How do I remove trailing whitespace using a regular expression?
-
03-12-2019 - |
سؤال
I want to remove trailing white spaces and tabs from my code without removing empty lines.
I tried:
\s+$
and:
([^\n]*)\s+\r\n
But they all removed empty lines too. I guess \s
matches end-of-line characters too.
UPDATE (2016):
Nowadays I automate such code cleaning by using Sublime's TrailingSpaces package, with custom/user setting:
"trailing_spaces_trim_on_save": true
It highlights trailing white spaces and automatically trims them on save.
المحلول
Try just removing trailing spaces and tabs:
[ \t]+$
نصائح أخرى
To remove trailing whitespace while also preserving whitespace-only lines, you want the regex to only remove trailing whitespace after non-whitespace characters. So you need to first check for a non-whitespace character. This means that the non-whitespace character will be included in the match, so you need to include it in the replacement.

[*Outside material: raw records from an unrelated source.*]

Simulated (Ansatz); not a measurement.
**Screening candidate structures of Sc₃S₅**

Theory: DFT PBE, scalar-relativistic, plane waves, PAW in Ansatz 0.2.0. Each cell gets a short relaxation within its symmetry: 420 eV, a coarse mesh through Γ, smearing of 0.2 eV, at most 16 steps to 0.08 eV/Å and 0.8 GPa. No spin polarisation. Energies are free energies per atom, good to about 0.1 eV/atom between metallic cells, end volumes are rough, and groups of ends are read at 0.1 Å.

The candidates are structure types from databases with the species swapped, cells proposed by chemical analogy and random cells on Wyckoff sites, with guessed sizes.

Regex: ([^ \t\r\n])[ \t]+$
Replacement: \1
or $1
, depending on the IDE
The platform is not specified, but in C# (.NET) it would be:
Regular expression (presumes the multiline option - the example below uses it):
[ \t]+(\r?$)
Replacement:
$1
For an explanation of "\r?$", see Regular Expression Options, Multiline Mode (MSDN).
Code example
This will remove all trailing spaces and all trailing TABs in all lines:
string inputText = " Hello, World! \r\n" +
" Some other line\r\n" +
" The last line ";
string cleanedUpText = Regex.Replace(inputText,
@"[ \t]+(\r?$)", @"$1",
RegexOptions.Multiline);
Regex to find trailing and leading whitespaces:
^[ \t]+|[ \t]+$
If using Visual Studio 2012 and later (which uses .NET regular expressions), you can remove trailing whitespace without removing blank lines by using the following regex
Replace (?([^\r\n])\s)+(\r?\n)
With $1
Some explanation
The reason you need the rather complicated expression is that the character class \s
matches spaces, tabs and newline characters, so \s+
will match a group of lines containing only whitespace. It doesn't help adding a $
termination to this regex, because this will still match a group of lines containing only whitespace and newline characters.
You may also want to know (as I did) exactly what the (?([^\r\n])\s)
expression means. This is an Alternation Construct, which effectively means match to the whitespace character class if it is not a carriage return or linefeed.
Alternation constructs normally have a true and false part,
(?( expression ) yes | no )
but in this case the false part is not specified.
To remove trailing white space while ignoring empty lines I use positive look-behind:
(?<=\S)\s+$
The look-behind is the way go to exclude the non-whitespace (\S) from the match.
[ |\t]+$
with an empty replace works. \s+($)
with a $1
replace also works.
At least in Visual Studio Code...
In Java:
String str = " hello world ";
// prints "hello world"
System.out.println(str.replaceAll("^(\\s+)|(\\s+)$", ""));